And as the Cook Political Report’s house editor, David Wasserman, noted on Twitter, there are now zero Republican elected officials at the state or federal level in the massive (and massively suburban) Fairfax County following state Del. Tim Hugo’s loss on Tuesday.
What should be of real concern to Republicans – from President Donald Trump on down – looking for insight from the 2019 elections into what will happen next year is that this suburban flight from the Republican brand isn’t new.
In the 2018 midterm election, Democrats retook their House majority largely on the strength of their victories is suburban seats in Pennsylvania, California and Florida. The 2018 national exit poll showed that suburban voters made up a majority of all voters (51%) and split their votes between Democratic and Republican candidates 49% each.

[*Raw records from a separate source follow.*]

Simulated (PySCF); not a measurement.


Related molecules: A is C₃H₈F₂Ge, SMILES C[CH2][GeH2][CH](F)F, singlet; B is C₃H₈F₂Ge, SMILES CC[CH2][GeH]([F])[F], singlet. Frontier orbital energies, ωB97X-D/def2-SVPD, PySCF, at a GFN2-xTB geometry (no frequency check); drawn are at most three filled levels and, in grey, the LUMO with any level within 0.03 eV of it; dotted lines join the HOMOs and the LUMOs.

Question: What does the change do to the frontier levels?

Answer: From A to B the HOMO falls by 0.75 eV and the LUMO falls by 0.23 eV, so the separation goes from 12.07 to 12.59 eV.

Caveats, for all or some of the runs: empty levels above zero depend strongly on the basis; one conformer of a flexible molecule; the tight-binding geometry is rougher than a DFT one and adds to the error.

That’s a seismic change from the GOP’s long-held dominance in the suburbs. In the 2014 and 2010 midterm elections, for example, Republicans carried suburban voters by 12 points. But Trump’s 2016 victory featured some backsliding in the suburbs for the GOP as he carried those voters 49% to 45% over Hillary Clinton.
The election results in 2018 and 2019 suggest that what was a skepticism toward the idea of a President Trump in 2016 has turned into outright sourness and opposition to him and his party in the three years since he won. Some of that is policy driven – Trump’s travel ban, his pledge to build a wall on the southern border, his child separation policy – and some is tonal. Suburban voters, particularly women, dislike Trump’s, um, aggressive approach to politics.
Regardless of the reasons, the reality – after the 2018 and 2019 elections is clear: Republicans have a major problem in the suburbs.
Even more frightening for the party? Trump seems dead-set on doubling down on his harsh rhetoric and conservative policies – all designed to ensure that his base never, ever leaves him. There is a clear cost to that base-first-last-and-only strategy.
And that cost is being borne by losing down-ballot Republicans in the suburbs across the country.